If someone gives me a green light, I'd love to have a go at it and
produce a consistent API.

Gregory Szorc
gregory.szorc at gmail.com

[1] https://github.com/indygreg/clang/tree/python_features/bindings/python
[2] https://github.com/indygreg/clang/compare/master...python_features

The remaining content in this message is essentially my developer notes
and explains why I did what I did. If you will be commenting, please
read it first.

------------------------------------------------------------------------

The patch is huge and touches pretty much the entire binding. Don't
attempt to grok the diff. Instead, just apply the patch and look at the
new state of the world.

I refactored enumeration definitions into a separate module for a few
reasons. First, it makes them centrally located. The cindex module is
already pretty large. Locating the enumerations within it was kinda
painful. Now that they are all in one module. They are easy to locate
and update, especially for core/C++ developers who just want to ensure
their new enumeration is defined without having to grok through a bunch
of Python. Second, having the enumerations in a separate file enforces a
separation of code and data. I think this is a good practice.
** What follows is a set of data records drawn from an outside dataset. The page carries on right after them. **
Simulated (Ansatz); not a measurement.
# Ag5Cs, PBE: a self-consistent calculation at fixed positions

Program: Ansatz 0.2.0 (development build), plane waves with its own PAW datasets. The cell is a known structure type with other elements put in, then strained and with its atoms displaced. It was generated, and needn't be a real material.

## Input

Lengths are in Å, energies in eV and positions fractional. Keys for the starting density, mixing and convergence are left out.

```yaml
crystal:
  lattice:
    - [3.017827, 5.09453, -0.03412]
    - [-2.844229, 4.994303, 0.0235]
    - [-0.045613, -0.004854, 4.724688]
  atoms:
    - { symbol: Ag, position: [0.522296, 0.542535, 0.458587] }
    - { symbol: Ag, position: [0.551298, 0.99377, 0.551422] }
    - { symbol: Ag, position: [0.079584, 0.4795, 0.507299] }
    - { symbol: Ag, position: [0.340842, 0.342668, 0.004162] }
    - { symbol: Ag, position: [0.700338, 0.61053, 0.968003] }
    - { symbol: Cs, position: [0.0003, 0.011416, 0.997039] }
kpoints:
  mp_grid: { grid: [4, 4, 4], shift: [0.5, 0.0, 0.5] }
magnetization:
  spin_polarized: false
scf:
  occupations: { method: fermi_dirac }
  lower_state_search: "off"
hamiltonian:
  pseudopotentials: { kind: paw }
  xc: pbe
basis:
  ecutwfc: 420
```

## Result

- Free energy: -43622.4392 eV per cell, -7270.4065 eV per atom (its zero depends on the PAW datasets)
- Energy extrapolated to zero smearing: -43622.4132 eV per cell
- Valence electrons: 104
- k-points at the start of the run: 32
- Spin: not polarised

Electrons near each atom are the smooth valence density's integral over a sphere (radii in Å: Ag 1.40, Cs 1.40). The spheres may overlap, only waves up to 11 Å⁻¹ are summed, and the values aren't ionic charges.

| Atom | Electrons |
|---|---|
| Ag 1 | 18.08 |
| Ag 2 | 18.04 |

As part of the enumeration refactoring, I changed how they are
implemented. The old method of creating a sparse list isn't very
Pythonic. I changed things to use a dictionary indexed by numeric value.
Also, having a constructor have the side effect of registering an
enumeration didn't feel right to me. I feel the new way of having a
"register" static method is more proper. There is some setattr() magic
involved, but the class members are still registered, the pydoc output
is proper, and the API is preserved, so I think everyone should be happy.

I refactored a number of the top-level classes so they no longer derive
from ctypes.Structure. Instead, the top-level data class derives from
__builtin__.object and contains an inner class which defines the CX*
structure. This does create an extra Python object for every instance,
but I feel the separation of logic and data makes more sense now. And,
there were FIXMEs in the source that implied this is the direction
someone wanted to take, so I went ahead and did it. Technically these
changes broke the API. However, I feel that anybody accessing things
that changed was using the module in a non-advertised manner and thus
breaking the API was acceptable. This was only likely being done in
places where the official bindings didn't fully support libclang. And,
since the patch pretty much fully supports libclang, they should be able
to use the new API rather easily.

As part of the class refactoring, I vastly overhauled the __init__
methods. The new world provides many more and convenient avenues to
creating objects through their constructors. The new world relies much
more on __init__ and much less on static class methods. See
SourceLocation for a good example. Again, I probably broke API
compatibility with a few constructors. And again, this was probably due
to using the API in a non-compatible manner.

As static object creation methods were deprecated in favor of __init__,
I changed some to emit a DeprecationWarning through warnings.warn. This
is easy enough to silence in clients, but it will require a code change.
This should be documented in the upgrade notes.

I consolidated all the ctypes function prototype foo to a single
function. As part of this, I got rid of the extra separate module symbol
referencing the function. Now, consumers reference the functions
directly on the loaded library. I also reordered the function list
alphabetically. While the libclang Doxygen docs separate functions by
modules, attempting to replicate this list in Python land was
cumbersome. For example, functions dealing primarily with curors were
scattered over a number of chunks. The new world is sorted purely
alphabetically and removes all doubts about where to insert a new
function in the list.

Please spend extra time on the docstrings. I'm still not too
familiar with the C/C++ internals, so I might have made some factually
incorrect statements. I welcome enlightenment.

I tried to ensure that references to parent objects are created
everywhere they are necessary. While I'm confident things are better
than they were, I can't guarantee things are perfect. Please review the
reference tracking and ensure that all proper objects are tracked.

A lot of newly implemented functionality is currently lacking unit
tests. I haven't even verified all functions work, so it is possible
some of it is horribly broken. Unfortunately, some of the tests I just
don't know how to write, as they deal with concepts I'm not familiar with.